This has been an excellent debate, with speeches of knowledge, poignancy and passion from all Members. I do, however, want to single out the maiden speech of the hon. Member for Newark (Robert Jenrick). I, too, came into this House after a long-run by-election, so I know what he has gone through. I wish my maiden speech had been as good as his; it marked him out as somebody from whom we will look forward to hearing more. I think he will have a long and strong period of time in this House and I wish him all the very best.
I am proud that in my maiden speech I mentioned the bombardment of the Hartlepools, and I want to return to that today, because 16 December this year will mark the centenary of that event. At 10 minutes past 8 on the morning of 16 December 1914, three German battle-cruisers started firing shells off the coast of the north-east towards Hartlepool and West Hartlepool. A total of 1,150 shells were fired over a 40-minute period, and 118 people, including 37 children, were killed in the bombardment and many hundreds were injured.

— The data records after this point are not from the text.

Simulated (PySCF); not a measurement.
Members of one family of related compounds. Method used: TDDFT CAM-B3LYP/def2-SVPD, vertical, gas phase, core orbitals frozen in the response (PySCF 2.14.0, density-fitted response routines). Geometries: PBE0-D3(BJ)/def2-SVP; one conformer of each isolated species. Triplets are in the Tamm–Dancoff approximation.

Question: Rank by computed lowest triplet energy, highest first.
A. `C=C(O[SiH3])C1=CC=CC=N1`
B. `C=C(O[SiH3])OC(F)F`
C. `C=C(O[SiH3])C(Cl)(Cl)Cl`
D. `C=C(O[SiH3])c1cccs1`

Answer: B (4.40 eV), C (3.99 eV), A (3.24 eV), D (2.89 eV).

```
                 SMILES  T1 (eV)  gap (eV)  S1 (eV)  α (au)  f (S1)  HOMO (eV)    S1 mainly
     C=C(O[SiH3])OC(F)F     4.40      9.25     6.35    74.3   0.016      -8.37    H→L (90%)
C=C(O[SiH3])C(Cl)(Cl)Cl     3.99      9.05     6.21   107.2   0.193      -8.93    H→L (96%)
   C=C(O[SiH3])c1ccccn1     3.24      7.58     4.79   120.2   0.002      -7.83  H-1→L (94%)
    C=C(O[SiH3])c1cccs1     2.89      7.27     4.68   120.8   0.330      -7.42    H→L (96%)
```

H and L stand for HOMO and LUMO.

I believe it is right for this House and the country to commemorate that event, because I believe it had profound and historic implications at local, national and international level. Certainly, at the local level my constituency experienced the horror and the carnage. The scene that morning in hundreds of Hartlepool homes will have been replayed countless times before and since: a mad rush to get children to school on time—children who
were probably thinking about the imminent arrival of Christmas a mere nine days later. What is not so usual, thankfully, is the confusion and terror that must have arisen after the shells started raining down.
As I said earlier, 118 people in Hartlepool and West Hartlepool were killed, including 37 children. Belk street, which is still standing and is still inhabited, was particularly badly affected. That is where the youngest victim, Benjamin Lofthouse, died; he was just seven months old. Families were torn apart. The Cornforths lost three generations to the bombardment on that day. Peter Whitecross, aged eight, and his brother John, aged six, were killed together. Sarah and Hannah Jobling were aged just six and four. William and Andrew Peart were aged just five and two. The Dixon family lost three children that day: George, aged 14; Margaret, aged eight; and Albert, aged seven.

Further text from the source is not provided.